This week Alex, our team member responsible for Curriculum Development, visited the École 42 school in Paris. A lot has been written about it and its revolutionary approach to training programmers (check this article on Quartz). Why revolutionary? There are no teachers, no application criteria, and their building is available 24/7 for its students. With the first batch having graduated, numbers are in now: 80% agreed to a job offer before they graduate and a full 100% started had a job right after the program. Its founder ” Xavier Niel was concerned about the future of France if it couldn’t catch up with digitalisation. Now, the 3-year program he founded trains 1000 top-notch programmers per year.

No Teachers? How do they learn then?

Log-In to any of the computers and you see your dashboard. The school is completely project-based with the central point being the intranet dashboard.

You see your current experiences points and level, then once you reach level 20 you’ve graduated. It’s generally expected to obtain 7 levels per year. Still, everyone can go at their own pace and most people graduate within 3-5 years.
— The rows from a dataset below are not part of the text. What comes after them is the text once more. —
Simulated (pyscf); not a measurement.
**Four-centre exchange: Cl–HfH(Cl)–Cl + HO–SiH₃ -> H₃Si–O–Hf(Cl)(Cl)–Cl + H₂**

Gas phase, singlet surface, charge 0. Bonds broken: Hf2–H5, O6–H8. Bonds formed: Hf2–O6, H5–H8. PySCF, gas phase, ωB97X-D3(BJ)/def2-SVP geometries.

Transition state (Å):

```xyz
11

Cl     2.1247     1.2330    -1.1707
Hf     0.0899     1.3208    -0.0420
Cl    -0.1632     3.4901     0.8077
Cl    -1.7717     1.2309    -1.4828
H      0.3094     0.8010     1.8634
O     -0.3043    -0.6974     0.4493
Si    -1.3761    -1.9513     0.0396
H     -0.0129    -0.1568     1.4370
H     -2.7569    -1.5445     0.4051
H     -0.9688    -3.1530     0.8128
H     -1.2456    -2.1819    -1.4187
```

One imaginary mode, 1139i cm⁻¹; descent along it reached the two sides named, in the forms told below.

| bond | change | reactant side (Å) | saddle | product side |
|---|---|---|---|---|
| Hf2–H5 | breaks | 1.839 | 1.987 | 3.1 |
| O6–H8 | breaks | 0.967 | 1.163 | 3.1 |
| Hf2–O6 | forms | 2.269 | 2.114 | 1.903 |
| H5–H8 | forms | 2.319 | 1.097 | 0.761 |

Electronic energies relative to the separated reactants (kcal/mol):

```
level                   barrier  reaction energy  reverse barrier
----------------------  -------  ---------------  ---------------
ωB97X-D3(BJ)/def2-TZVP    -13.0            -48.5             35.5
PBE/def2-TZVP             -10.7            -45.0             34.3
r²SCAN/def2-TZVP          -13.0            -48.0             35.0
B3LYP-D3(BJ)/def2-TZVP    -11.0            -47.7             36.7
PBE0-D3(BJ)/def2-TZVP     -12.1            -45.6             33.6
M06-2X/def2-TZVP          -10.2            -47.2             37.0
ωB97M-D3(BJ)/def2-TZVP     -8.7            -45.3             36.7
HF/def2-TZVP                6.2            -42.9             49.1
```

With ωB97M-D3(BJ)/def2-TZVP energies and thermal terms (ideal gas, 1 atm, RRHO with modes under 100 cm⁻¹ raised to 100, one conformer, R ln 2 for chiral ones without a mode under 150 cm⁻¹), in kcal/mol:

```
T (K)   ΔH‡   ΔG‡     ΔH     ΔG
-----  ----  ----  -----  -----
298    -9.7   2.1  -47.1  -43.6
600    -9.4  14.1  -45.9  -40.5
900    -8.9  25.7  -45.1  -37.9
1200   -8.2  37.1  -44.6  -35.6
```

On the dashboard, you see a map of projects with different directions to take. Tracks are Algorithms & AI, Security, and Visual Projects like games, web and mobile apps.
Some projects are solo projects, many 2-person projects, and some larger group projects. Each project starts with a 5-10 page pdf document containing context, basic requirements and some further directions for extra points and creativity.

Since there are no teachers, they also found a solution for project feedback: once you press submit, 3-5 peers get a notification with information about where you’re sitting. and automatically come to give you a grade and feedback. You then give feedback on their feedback too. And like in the Google Intranet, there are plenty of internal subdomains for random things. Here, you can e.g. access the security cameras under Because of this, people are comfortable leaving their phone on their workspace.

Where to get help

Every project has a related forum where students can share information, questions, and ideas. Then there are short staff videos (<10m) that explain a central concept. And finally there is a Slack Channel for chatting (like in most start-ups). Didactic staff won’t bother answering project-related question. You will have to find the answer yourself. And judging from their graduates and 100% job-placement rate it is working.

Open for anyone who wants to become a programmer

One thing that sets this education system apart from the traditional “haute écoles” is the openness. They don’t care about your high school grades, motivation letters, or extracurricular experience. Even with a criminal record, you’re not being discriminated against. To apply, you have to play some logic games online, and then you get invited to the “piscine”, french for swimming pool. Being pushed into cold water, you have 4 weeks to finish the projects, and the best 1000 students can continue from there.

Strongly gamified approach

A space like this needs certain rules. Being caught taking the elevator or eating in front of the screen means doing community work. To decide what to do, you spin a wheel. A punishment could be cleaning every monitor on a floor. In the staff office, around 20 persons are working, divided in a pedagogical team, a security team, and the intranet team. Through their projects, experience points are earned and progress is made. And for big achievements you get points and can spend those on real-life stuff. Basically, this 3000-person school is run through a platform and a 24 persons of staff!


RefugeesCode uses online courses

Yet we can learn a lot from the methods École 42 is using. We have decided to go for an intensive 12-week online course from Harvard, followed by 12 weeks of projects to build a portfolio. At the end of these 6 months, participants do a 3-month internship at a company we arrange for them. The advantages with online courses is that we don’t reinvent the wheel. And we can guarantee a certain standard for each participant. Yet also Harvard CS50 is following a project-based structure using “Problem Sets” that require a participants to implement the concepts they’ve learned from the lectures. They come from different real-life domains such as cryptography, geography, forensics, and many more.
With the experience we’re gaining now, maybe we’ll one day be able to launch a similar program in Austria. We have now seen that it works and we can prepare cases for the project phase, and know what a future structure may look like.